12 March 2009

Lentorama 2009: Great(?) Moments in Catholics on Television

October 12, 1964: WIHS-TV airs its first broadcast

The archdiocese of Boston aired its first televised mass on January 1, 1955, celebrated by Cardinal Cushing. This would mark the start of the archdiocese's involvement in television, later formalized in the creation of the Catholic Television Center, originally located on Granby Street.

Looking to get its own air, the archdiocese obtained a broadcast license. When WIHS debuted, it was an early, if not first, Catholic-operated TV station that showed both religious and general entertainment programming.

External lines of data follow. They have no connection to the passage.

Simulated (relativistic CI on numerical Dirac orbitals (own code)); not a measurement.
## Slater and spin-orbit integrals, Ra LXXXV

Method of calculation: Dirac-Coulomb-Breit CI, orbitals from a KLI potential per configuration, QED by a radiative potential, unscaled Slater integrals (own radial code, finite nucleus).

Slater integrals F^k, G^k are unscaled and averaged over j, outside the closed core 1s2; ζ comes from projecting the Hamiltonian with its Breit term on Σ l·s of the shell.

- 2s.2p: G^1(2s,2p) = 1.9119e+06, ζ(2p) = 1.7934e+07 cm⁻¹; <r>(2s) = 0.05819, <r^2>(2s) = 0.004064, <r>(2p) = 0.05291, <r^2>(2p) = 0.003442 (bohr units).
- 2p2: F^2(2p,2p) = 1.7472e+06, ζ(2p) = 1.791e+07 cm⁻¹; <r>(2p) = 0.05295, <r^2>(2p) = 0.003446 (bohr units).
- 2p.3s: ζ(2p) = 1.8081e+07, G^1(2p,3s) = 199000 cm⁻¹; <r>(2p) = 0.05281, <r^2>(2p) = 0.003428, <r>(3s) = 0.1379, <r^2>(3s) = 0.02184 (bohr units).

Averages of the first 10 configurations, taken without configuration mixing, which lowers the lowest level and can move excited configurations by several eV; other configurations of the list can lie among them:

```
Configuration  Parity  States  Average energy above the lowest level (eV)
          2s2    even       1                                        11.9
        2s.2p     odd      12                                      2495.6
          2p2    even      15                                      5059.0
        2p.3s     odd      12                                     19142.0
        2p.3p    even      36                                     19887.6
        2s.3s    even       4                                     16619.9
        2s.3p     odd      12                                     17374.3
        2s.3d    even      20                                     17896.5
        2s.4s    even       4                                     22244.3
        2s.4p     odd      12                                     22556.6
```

Two years after its start, though, the license was sold to Storer Broadcasting, who would continue to operate on WIHS's channel but with a name derived from its stock ticker symbol. Thus was born WSBK-TV, channel 38, Boston's first independent TV station and the first widely popular (and accessible) station in UHF.

While WSBK would continue to show some religious programming, the Catholic Television Center would continue to look for its own venue. In 1983 it would move on to cable as Boston Catholic Television (BCTV), and then go for a more national audience in 2006 when rebranded simply as Catholic TV, though it lags behind EWTN in reach. But more about EWTN later.

1 comment:

Greg said...

So that's why people recite five Ask the Managers as penance.